Machiavelli in Love

Something of a historical villain, Niccolo Machiavelli is one of history’s most enduring characters.  A staple in high school history books and a standard question on the European History Advanced Placement exam, Machiavelli is forever remembered for his political commentary, The Prince, and its amoral philosophy that “the ends justifies the means”.  Modern scholarship has done little – if anything – to refute Machiavelli’s reputation as a Renaissance bad boy.  For instance, in the index to his book Machiavelli’s Virtue, Harvey Mansfield indexes the word “Machiavellism” as  “See also evil” (366). Furthermore, in his text Mansfield tries to explain that Machiavelli never actually wrote the exact phrase “the ends justifies the means” by instead writing,  “…he said worse: that the end makes the means honorable, and that moral men believe this” (27).   While it’s useless to refute Machiavelli’s amoral attitude in The Prince, it’s not fair to judge Machiavelli, the man, as merely sinister and heartless.  In fact, to call him heartless would indeed be a grave error, for just as much as he was a critic and anticleric, Machiavelli was an experienced and passionate lover. 

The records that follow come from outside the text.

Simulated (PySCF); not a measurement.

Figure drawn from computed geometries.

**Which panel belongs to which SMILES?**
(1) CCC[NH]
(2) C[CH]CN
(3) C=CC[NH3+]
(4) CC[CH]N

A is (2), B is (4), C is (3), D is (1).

Consider this sonnet written to Francesco Vettori in January 1515:   

Many times the young Archer

had already tried to wound my breast

with his arrows, because he takes pleasure

in showing contempt for and inflicting injury on others;

  and although those arrows were sharp and fierce,

so much so that a diamond couldn’t have withstood the blow,

nonetheless they found such a resistant target

that he had little regard for all their power.

  So he, full of indignation and fury,

In order to give proof of his exalted excellence,

Changed quiver, changed arrow and bow;

  and he fired one with such violence

that I still grieve over my wounds,

and I confess and acknowledge his power.   (Najemy 326)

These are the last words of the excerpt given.